The global megacompanies supplying some of Britain’s most popular meat brands, including KFC, Nando’s chicken and Sainsbury’s organic range, appear to have been using offshore companies that allow them to avoid paying millions of pounds in tax in the UK.
An investigation by the Guardian and Lighthouse Reports has found that two companies – Anglo Beef Processors UK and Pilgrim’s Pride Corporation (owned by Brazilian beef giant JBS) – appear to have reduced their tax bill by structuring their companies and loans in a way that allows them to take advantage of different tax systems, in what one expert has described as “aggressive tax avoidance”.
These practices are not illegal, but they have proliferated over the past couple of decades as multinational companies and their accountants spot opportunities to reduce their tax bills. Many argue that complicated financial structures can allow some companies to avoid paying their fair share of tax. And that, they say, leads to falling income for national governments as taxpayers are forced to pick up the tab.
In this instance, the meat companies concerned have branches both in the UK and in the Netherlands and Luxembourg, which have different tax regimes. By lending money from a company in one country to a related company in the other, and then borrowing it back at a different interest rate, the companies can significantly and legally cut their tax bills.
A tax expert suggested the strategies used by Anglo Beef Processors UK and Pilgrim’s Pride Corporation amounted to “aggressive tax avoidance” and, while not illegal, were “inconsistent with good corporate citizenship. And the public, who are customers of all these meat companies, doesn’t like it.”
The Guardian and Lighthouse Reports estimated that the two meat companies appear to have avoided paying tax on more than £160m.

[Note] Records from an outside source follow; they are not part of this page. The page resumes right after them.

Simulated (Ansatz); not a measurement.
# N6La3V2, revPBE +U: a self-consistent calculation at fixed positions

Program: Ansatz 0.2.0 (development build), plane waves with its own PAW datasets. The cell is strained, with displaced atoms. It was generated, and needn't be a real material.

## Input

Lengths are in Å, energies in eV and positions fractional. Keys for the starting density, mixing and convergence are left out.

Both companies said they were tax compliant in all the jurisdictions in which they operate.
UK’s top beef producer
Anglo Beef Processors UK (ABP UK) runs the ABP Food Group’s UK beef operation and is the UK’s top producer of beef. It is a leading supplier of meat to UK supermarkets through own-label and branded products.
ABP UK appears to have transferred interest payments to another company in the ABP Food Group – Trojaan Investering BV – based in the Netherlands, according to Trojaan’s publicly available annual reports published by the Dutch Business Register.
In its annual reports, Trojaan Investering BV describes itself as a financing company and says it is part of the ABP Food Group. Its reports also say the company has no employees.
Its 2017 annual report detailed a loan of £63m given to ABP UK at an interest rate of 5% and repayable in December 2022. This would equate to £3.15m in interest paid each year by ABP UK to Trojaan, which would be deductible from its UK tax bill.
The report shows Trojaan took out interest-free loans from other group companies based in Ireland and Jersey.
According to its annual reports between 2013 and 2017, Trojaan made €118m (£103m), almost all of which was from interest on loans to other group companies owned by the ABP Food Group. Between 2013 and 17, its reports appear to show Trojaan paid €1.1m (£960,000) in tax, an average effective tax rate of 0.9%.
As an unlimited company, ABP UK is not required to file public accounts.
A spokesperson for ABP said: “We have been and remain tax compliant in all jurisdictions in which we operate. We have no further comment to make.”
World’s biggest meat company
Pilgrim’s UK and Moy Park – both part of the US-based Pilgrim’s Pride Corporation – currently control 25% and 30% of the UK pork and poultry markets respectively, according to their websites, and are both majority owned by the world’s biggest meat producer, the Brazilian beef giant JBS.
The UK holding company of Pilgrim’s UK and Moy Park – called Onix Investments UK Ltd – appears to have made interest payments totalling $172.8m (£147m) to a group company based in Luxembourg called Sandstone Holdings over a four-year period between 2017 and 2020, according to publicly available annual reports filed in Luxembourg.
According to its annual reports, Sandstone Holdings appeared to lend money to Onix at 6% and 7.5% interest between 2017 and 20, but appeared to borrow money from other companies owned by the group interest-free.
Sandstone Holdings recorded profits of $160m (£141m) between 2017 and 2020 and appeared to have paid $299,000 (£220,000) in tax, according to its company reports, an average effective tax rate of 0.19%. Sandstone Holdings had no staff costs in that period, suggesting that it didn’t employ anyone.
In response to the use of offshore companies and the deducting of interest payments to them by ABP UK and Pilgrim’s Pride Corporation, Reuven Avi-Yonah, a professor of law at the University of Michigan Law School, suggested there was “no question that this is aggressive tax avoidance”.
“These companies get financed by 0% loans and they pay very little tax because they’re holding companies and Luxembourg and the Netherlands apply special taxing rules to holding companies in order to attract business,” said Avi-Yonah, who is also a former consultant to the Organisation for Economic Co-operation and Development (OECD).
Alex Cobham, CEO of the Tax Justice Network, suggested that “this gives all the appearance of tax avoidance, designed to prevent the declaration and taxation of profits in the location of the underlying real activity – ie, the place where the profits actually arise. What I may consider abusive is not necessarily unlawful, however, such are the failings of the international tax rules.”
A spokesperson for JBS USA and Pilgrim’s said: “Pilgrim’s and its subsidiaries work to ensure compliance with all tax laws and regulations of the countries in which the companies operate, as well as openness and transparency in the approach to dealing with tax authorities.
“In the UK, Pilgrim’s has invested approximately £2bn since 2017 in acquisitions and capital expenditures, and it is focused on continued investment in the region.”